Japan's harsh lesson has considerable resonance in the UK. The Governor in his Mansion House speech last week noted that that the path to full recovery will be protracted. This could prove to be optimistic. Mervyn King highlighted the fact that;"unlike previous recessions the crisis wasn't preceded by an unsustainable boom in output. In the five years leading up to the crisis, overall growth remained close to its long-run average and inflation differed from the 2% target on average by only 0.2 percentage points". Instead the catalyst for the crisis was excessive lending with the Governor underlining that the financial sector became too big and too highly leveraged; "the size of the financial sector as a proportion of GDP, five times that in the United States". The strange dichotomy between productive potential growth and rapid lending growth can be explained by weak current and potential income, which drove consumers to borrow heavily to maintain living standards.
This brings us to the crux of the debate over consumers' income deficiency. Consumers borrowed heavily during the noughties to maintain their living standards as real wages failed to keep pace with real economic activity and more importantly consumer income expectations. The average earnings chart shows that consumer income growth slowed during the decade despite above trend economic growth. Consumers' disappointment was not confined to current income expectations as the dismantling of corporate pension schemes also damaged permanent income expectations encouraging investment in residential property to compensate for the decline in prospective pension income. Employment growth was slow outside of the public sector, evident by the modest decline in the internationally recognised measure of unemployment, the ILO fell from 6% at the start of the decade to a low of 4.70% in August 2004 and the current rate of 7.20% is the highest since July 1997, just after the Labour Government's first election victory.
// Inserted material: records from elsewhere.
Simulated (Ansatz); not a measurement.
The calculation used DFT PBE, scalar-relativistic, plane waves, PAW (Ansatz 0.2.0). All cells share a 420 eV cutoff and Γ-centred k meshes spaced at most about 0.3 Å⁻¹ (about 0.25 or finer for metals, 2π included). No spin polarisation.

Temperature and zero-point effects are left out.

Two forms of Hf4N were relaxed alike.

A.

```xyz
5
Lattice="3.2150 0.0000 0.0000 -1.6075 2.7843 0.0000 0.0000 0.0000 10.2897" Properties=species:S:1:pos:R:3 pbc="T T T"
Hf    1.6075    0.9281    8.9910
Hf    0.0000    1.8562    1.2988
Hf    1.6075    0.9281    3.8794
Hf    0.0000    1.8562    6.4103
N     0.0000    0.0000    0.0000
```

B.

The government undoubtedly breathed a sign of relief at the smaller than expected increase in the claimant count unemployment increase of 39,300 during May. This was less than the consensus forecast of 60,000+ and the six monthly averages of 80,000 (including the outsized 140,000 rise in February). The ILO measure of employment, which is released with a lag declined by 232,000 in the three months to April to reach 2.26mn, the highest level since November 1996, while vacancies continued to decline as employment opportunities rapidly deteriorated. We continue to expect unemployment to rise further over the next few years to more than 3m, which in turn will push the unemployment rate above 10%. The rise in unemployment over the past three months has been smaller than expected because companies have been hoarding labour and cutting hours (see Alex Cartoon in today's Telegraph). Average hours have fallen at a record rate over this period. The result has been falling productivity and rising unit wage costs that have undoubtedly led to a desire to maintain margins and will have contributed to the higher than expected consumer price inflation.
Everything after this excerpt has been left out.